How Did We Miss the Swiss?
Macroeconomists love Japan, but I'm not so sure that Japan loves macroeconomists. Since the 1990s, the country has been stuck in a sort of macroeconomics-museum display case for what happens when you let nominal-income growth die.
Now, I like the Japan example as much as anybody else, but there's a problem with doing lots of analysis on only one case: it's hard to exclude hypotheses for what is to blame for Japan's inability to resuscitate nominal growth.
Is it the fecklessness of the Bank of Japan? Japan's hot-and-cold fiscal policy? Deep structural issues? Some mix? With one example, you can't vary the monetary, fiscal, and structural conditions and see which countries end up in Japan's situation and those which don't.
We may be losing the Japan case soon, too -- thank you, Shinzo Abe and Haruhiko Kuroda -- although who knows if the EU ends up replacing it behind the display case. But I'm writing this post because I think we've ignored another economy that has spent decades with extraordinarily and persistently low nominal growth and overnight interest rates: Switzerland.
Over the last fifteen years there, NGDP growth has averaged 2.7 percent per year and CPI inflation has averaged 0.7 percent per year. CPI inflation has hit zero five times in fifteen years: in 1998-1999, 2004, 2007, 2009-2010, and 2012-2013. Inflation has been similarly low as measured by the GDP deflator.
The Swiss National Bank's monetary policy instrument, the 3-month LIBOR in Swiss Franc, has averaged 1.2 percent over those fifteen years. In fact, it hasn't been lifted above 3.5 percent in those fifteen years. The central bank has three times in a row -- in the late 1990s, the early 2000s, and now -- found it impossible to maintain even modest short-term lending rates without smothering nominal growth. Nominal growth seems to run in brief bursts, falling back to zero though only once below.
The Swiss central bank has an inflation target of "no more than 2% a year for the medium to long term," which sounds to me like a stricter version of the ECB's target. It formally adopted the target in 2000 but obeyed it beforehand.
The consequence of that framework is that the policy rate has been perpetually at or just above the zero lower bound. The last time I wrote about Switzerland, in fact, I was describing its effort to stop outright deflation by placing a ceiling on the foreign-exchange value of the currency. That effort has succeeded, and deflation is over, but there's no sign that the bank is going to be able to lift its policy rate soon.

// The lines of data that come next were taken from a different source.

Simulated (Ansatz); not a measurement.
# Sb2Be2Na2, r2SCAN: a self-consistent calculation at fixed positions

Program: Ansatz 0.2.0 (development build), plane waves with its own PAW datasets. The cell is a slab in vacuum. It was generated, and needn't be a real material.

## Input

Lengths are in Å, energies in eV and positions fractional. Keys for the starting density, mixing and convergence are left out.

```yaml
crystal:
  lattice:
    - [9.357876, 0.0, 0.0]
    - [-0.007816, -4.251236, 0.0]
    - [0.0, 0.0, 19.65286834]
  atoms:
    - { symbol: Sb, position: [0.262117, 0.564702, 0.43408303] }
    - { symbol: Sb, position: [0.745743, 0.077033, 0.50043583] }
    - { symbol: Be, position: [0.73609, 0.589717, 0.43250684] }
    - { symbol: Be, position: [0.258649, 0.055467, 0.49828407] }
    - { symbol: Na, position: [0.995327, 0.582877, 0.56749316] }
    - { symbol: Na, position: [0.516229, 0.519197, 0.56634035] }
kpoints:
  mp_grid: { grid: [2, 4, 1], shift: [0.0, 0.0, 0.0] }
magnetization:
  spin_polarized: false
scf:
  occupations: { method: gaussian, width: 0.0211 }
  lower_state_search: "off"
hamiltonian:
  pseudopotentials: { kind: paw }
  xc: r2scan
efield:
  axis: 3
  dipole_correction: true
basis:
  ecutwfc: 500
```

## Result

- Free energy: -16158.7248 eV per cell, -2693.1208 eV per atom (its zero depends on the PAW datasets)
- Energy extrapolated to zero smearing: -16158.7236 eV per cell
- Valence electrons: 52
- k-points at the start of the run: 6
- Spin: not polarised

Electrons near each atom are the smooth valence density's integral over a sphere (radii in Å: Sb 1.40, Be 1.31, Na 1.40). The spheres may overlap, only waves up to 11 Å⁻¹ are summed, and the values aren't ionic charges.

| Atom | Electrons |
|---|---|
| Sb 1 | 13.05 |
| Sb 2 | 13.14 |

It's funny that American economists reach for Japan to study an economy with ultralow interest rates and weak nominal growth. Switzerland is more like the U.S. than Japan could ever be.
Switzerland has flexible labor markets -- and, more generally, it's hard to claim that the country faces anything quite like Japan's structural problems. Yet it still has -- if by apparent choice -- spent fifteen years with the same problems of monetary policy locked at zero and sputtering nominal growth.
Almost nothing, as far as I can tell, has been written about Switzerland's place at the zero lower bound. The only things I can find are...two decade-old papers by a guy named Ben Bernanke. Well, at least I know one economist was watching. What happened to the Swiss wasn't missed.